In recent weeks, the 4A’s (Advertising Agencies Association of America) has noted a significant increase in the number of calls from member agencies concerning changes in the nexus standards in various states. The purpose of this bulletin is to bring these changes and their implications to your attention. If you have not yet done so, you may want to discuss state nexus questions with your tax counsel.
A Changing Standard; Aggressive Enforcement :
A new 2010 nexus change in Washington State, and aggressive new enforcement of current laws in Ohio, Connecticut, Minnesota, North Carolina and Michigan, among other states, appear to be critical indicators of change in the way cash-hungry states are approaching nexus rules.
The Washington State ordinance, effective June 1, 2010, is of particular interest in that it is one of the most far-reaching enacted to date and is similar in approach to a model law on nexus endorsed by, and currently being circulated by, the Multistate Tax Commission, an intergovernmental state tax group formed by the states.
As per a “Special Notice,” issued by the Washington State Department of Revenue on July 9, 2010, “Under the new economic nexus standard, advertising income, and other ‘apportionable’ income you may receive from Washington, could become subject to Washington’s business and occupation (B&O) tax on an apportioned basis.”
Economic Nexus :
The key to these changes are new rules defining “economic nexus.”
Rather than requiring a company to simply have a physical presence in the state, the economic nexus standards recently added and adopted by Washington State, apply to businesses that earn significant income within the state and “enjoy benefits from doing business there.”
The Washington State nexus standard applies to “apportionable income” from various service activities and royalty income.
Under the new tax law, a business has substantial nexus with Washington State if in a tax year it has at least one of the following “factors” in the state:
It is commercially domiciled in Washington;
It owns property with an average value exceeding $50,000;
It provides a payroll exceeding $50,000 (including certain third-party costs);
It collects receipts exceeding $250,000; or
At least 25% of its worldwide property, payroll, or gross receipts are collected in the state.
State tax analysts believe that the early success of the Washington State model and the widespread marketing of the model law will almost certainly result in even greater interest in nexus change in the states. Several state tax consultants are predicting that the tightening of nexus standards for state income tax will expand to almost all states in the next three to five years.
While many business groups have sought to prevent the changes in nexus regulations, the new rules have been adopted in every state where they have been proposed. A number of larger states such as New York have indicated that they may consider the new definitions during the next legislative session.
Ohio Commercial Activity Tax :
As another example, the regulations of the Ohio Commercial Activity Tax (CAT), originally implemented in 2005, have a similar focus and raise a number of questions for advertising agencies in particular. The Ohio rules consider nexus in terms of the purchaser’s “principal place of business.”

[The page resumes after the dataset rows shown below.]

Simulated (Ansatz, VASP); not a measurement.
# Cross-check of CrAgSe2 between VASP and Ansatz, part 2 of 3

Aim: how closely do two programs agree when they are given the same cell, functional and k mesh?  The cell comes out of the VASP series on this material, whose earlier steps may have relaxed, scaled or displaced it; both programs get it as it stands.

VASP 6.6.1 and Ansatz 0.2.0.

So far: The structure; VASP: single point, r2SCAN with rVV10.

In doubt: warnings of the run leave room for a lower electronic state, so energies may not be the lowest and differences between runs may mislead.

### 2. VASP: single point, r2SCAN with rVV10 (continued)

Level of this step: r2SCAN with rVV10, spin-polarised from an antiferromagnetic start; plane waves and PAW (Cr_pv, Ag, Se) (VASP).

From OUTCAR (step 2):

According to the Ohio Department of Taxation, Commercial Activity Tax Division “Generally, if taxable gross receipts exceed $150,000 at any point during a calendar year beginning July 1, 2005, (businesses) may be subject to a CAT tax.” The CAT only applies to those gross receipts that are sitused (i.e., sourced) to Ohio.
Persons with no physical presence in Ohio may still be subject to the CAT provided “bright-line” presence exists with the state. Whether or not bright-line presence exists is determined entirely by the quantitative data of the person. As provided by information release CAT 2005-02, a person has a bright-line nexus with Ohio for purpose of the CAT if that person has any of the following in this state at any time during the calendar year:
$50,000 of their property;
$50,000 of their payroll;
$500,000 of their gross receipts;
25% of their total property, total payroll, or total gross receipts; or
The Ohio regulations and those of other states use “gross receipts” as a criteria in establishing the nexus standard and calculating the income tax, a definition of continuing concern to advertising agencies that process large amounts of pass-through funds.
In recent weeks, both Ohio and Washington have begun an aggressive campaign to contact out-of-state advertising agencies with local clients, asking questions about the agency’s tax status. To date, however, neither state has issued guidance on the definition of gross receipts.
Sal Conte (email@example.com) in the 4A’s New York office and Linda Dove (firstname.lastname@example.org) in the 4A’s Washington office are collecting information about member experiences with state nexus standards. Please share any insights and information about your agency’s experience with them.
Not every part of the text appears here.